So, I've been playing a bit with the information I saw in this thread (thank you all for the responses) and I got something super simple working: https://gist.github.com/argaen/056a43b083a29f76ac6e2fa97b3e08d1

What I like about this (and that's what I was aiming for) is that the user uses the same class/interface no matter if its inside asyncio world or not. So both `await fn()` and `fn()` work producing the expected results.

Now some cons (that in the case of my library are acceptable):

- This aims only for asyncio compatibility, other async frameworks like trio, curio, etc. wouldn't work
- No python2 compatibility (although Nathaniel's idea of bleaching could still be applied)
- I guess it adds some overhead to both sync and async versions, I will do some benchmarking when I have time (actually this one will be the one deciding whether I do the integration or not)

Pros:

- User is agnostic to the async/sync implementation. If you are in asyncio world, just use `async fn()` and if not `fn()`. Both will work
- There is compatibility between classes using this approach
- No duplication of code

I haven't thought yet about async context managers, iterations and so but I guess there is a way to fix that too (or not, I have no idea).
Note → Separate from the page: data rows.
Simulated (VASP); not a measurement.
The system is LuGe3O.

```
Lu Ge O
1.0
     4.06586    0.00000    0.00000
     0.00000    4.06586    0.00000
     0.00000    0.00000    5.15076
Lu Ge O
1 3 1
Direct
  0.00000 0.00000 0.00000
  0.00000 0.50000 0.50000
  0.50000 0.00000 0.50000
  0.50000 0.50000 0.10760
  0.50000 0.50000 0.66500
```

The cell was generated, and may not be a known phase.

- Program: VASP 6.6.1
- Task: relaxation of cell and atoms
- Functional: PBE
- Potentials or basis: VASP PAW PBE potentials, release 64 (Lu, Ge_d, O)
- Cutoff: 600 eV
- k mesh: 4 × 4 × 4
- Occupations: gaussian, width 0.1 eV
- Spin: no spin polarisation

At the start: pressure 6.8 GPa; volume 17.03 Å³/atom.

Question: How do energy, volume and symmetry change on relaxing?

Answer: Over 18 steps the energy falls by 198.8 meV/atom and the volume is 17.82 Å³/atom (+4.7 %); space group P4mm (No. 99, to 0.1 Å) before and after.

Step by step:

One fun part of all this is if its possible (meaning easily) to reuse also the tests to test both the sync and the async version... :rolling_eyes:








On Fri, Jun 9, 2017 at 9:52 PM Yarko Tymciurak <yarkot1@gmail.com> wrote:
...so I really am enjoying the conversation.

Guido - re: "vision too far out":  yes, for people trying to struggle w/ async support in their libraries, now... but that is also part of my motivation.   Python 5?  Sure...  (I may have to watch it come to use from the grave, but hopefully not... ;-) ).  Anyway, from back-porting and tactical "implement now" concerns, to plans for next release, to plans for next version of python, to brainstorming much less concrete future versions - all are an interesting continuum.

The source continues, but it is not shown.